RST Annotation
UAM CorpusTool supports the annotation of texts in terms of Rhetorical
Structure Theory (RST) (Mann & Thompson 1987).
NOTE: This functionality is barely functional! - will improve in later releases.
Getting Started
It is assumed you are familiar with how to use UAM CorpusTool.
If not, read through the manual/tutorial.
- Create an RST Layer
Firstly, add a new layer, give it a name (e.g., "RST"), specify as
"Rhetorical Structure" and then select a mode of automatic segmentation.
Paragraph should work for any language. Sentence will work for any language
where a "." terminates a sentence (you may need to correct mistakes it makes).
- Load in texts: You can either load in new texts, or import
texts annotated with RSTTool:
- Importing RSTTool texts: you can load in texts already annotated with
RSTTool (they must be saved in format .rs3). Under the File menu, select "Import Files",
select "RSTTool", specify either Single File or "Folder of Files". Then select the
file or folder you want imported. On the next pane, select the layer you created in the last
step. On the next pane, specify where you want your file(s) stored within your project folder
(a subcorpus name: all texts are assigned to a sub-corpus).
- Importing new texts: press the "Extend Corpus" button on the Project window.
See the manual for more details. Then press the "Incorporate" button to make them available for annotation.
- Annotating a text: To open a text for annotation, click on the button next to a file
with the name of your RST layer.
A window should open, showing your text.
- Segmenting the text: click at the point in the text where you want to segment.
If you get it wrong, currently the only way to correct segmentation is to click on the Actions
menu in the Toolbar and select "Show Text", which switches to the usual CorpusTool interface
and you can change segment boundaries here. This will be fixed in later versions.
- Structuring the text: Each segment in the text tree has a blue dot.
Drag the blue dot of one node to another blue dot, and you will be prompted for the relation
type between them (dragging from the satelite to the nucleus).
- Inserting other types of elements: RSTTool supported three types of elements
as well as rhetorical relations:
- Multinuclear nodes: groupings
of text segments in lists, joint, sequence, etc. (all elements have equal status).

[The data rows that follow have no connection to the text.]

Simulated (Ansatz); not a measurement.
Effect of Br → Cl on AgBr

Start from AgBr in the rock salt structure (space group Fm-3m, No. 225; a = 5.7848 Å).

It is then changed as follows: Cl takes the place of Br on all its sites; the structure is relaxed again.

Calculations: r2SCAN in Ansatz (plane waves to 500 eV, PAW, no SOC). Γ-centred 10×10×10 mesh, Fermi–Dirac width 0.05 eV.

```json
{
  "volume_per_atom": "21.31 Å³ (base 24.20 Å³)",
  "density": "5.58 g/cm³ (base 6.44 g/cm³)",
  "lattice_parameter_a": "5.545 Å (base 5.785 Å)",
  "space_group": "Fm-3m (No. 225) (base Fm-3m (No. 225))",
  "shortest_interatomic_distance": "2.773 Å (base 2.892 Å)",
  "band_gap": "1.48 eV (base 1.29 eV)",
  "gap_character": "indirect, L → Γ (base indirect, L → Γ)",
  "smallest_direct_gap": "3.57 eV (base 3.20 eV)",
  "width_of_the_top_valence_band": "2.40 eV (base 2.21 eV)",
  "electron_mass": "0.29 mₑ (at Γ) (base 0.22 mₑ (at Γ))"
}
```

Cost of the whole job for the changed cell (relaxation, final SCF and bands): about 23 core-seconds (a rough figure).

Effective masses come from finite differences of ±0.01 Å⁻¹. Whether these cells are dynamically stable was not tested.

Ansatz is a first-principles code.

- Schema: basically constituency structure (each element links to a parent node by a named relation, e.g,
Orientation, Complication, Resolution).
- Span: just a line over a node and all of its satelites, used mainly for graphical
niceness.
To insert any of these nodes over a text node, right click on the blue dot of a node
(its 'handle') and select one of the options from the presented list.
- Unlinking a subtree or node: right click on a node and select "Unlink Node"
to unlink it from its nuceus, multinuclear complex or schema.
- Assigning features to segments: Move between segments with the < and > buttons,
and code as you do with non-RST interfaces (see "Text Annotation" in the menu on the left).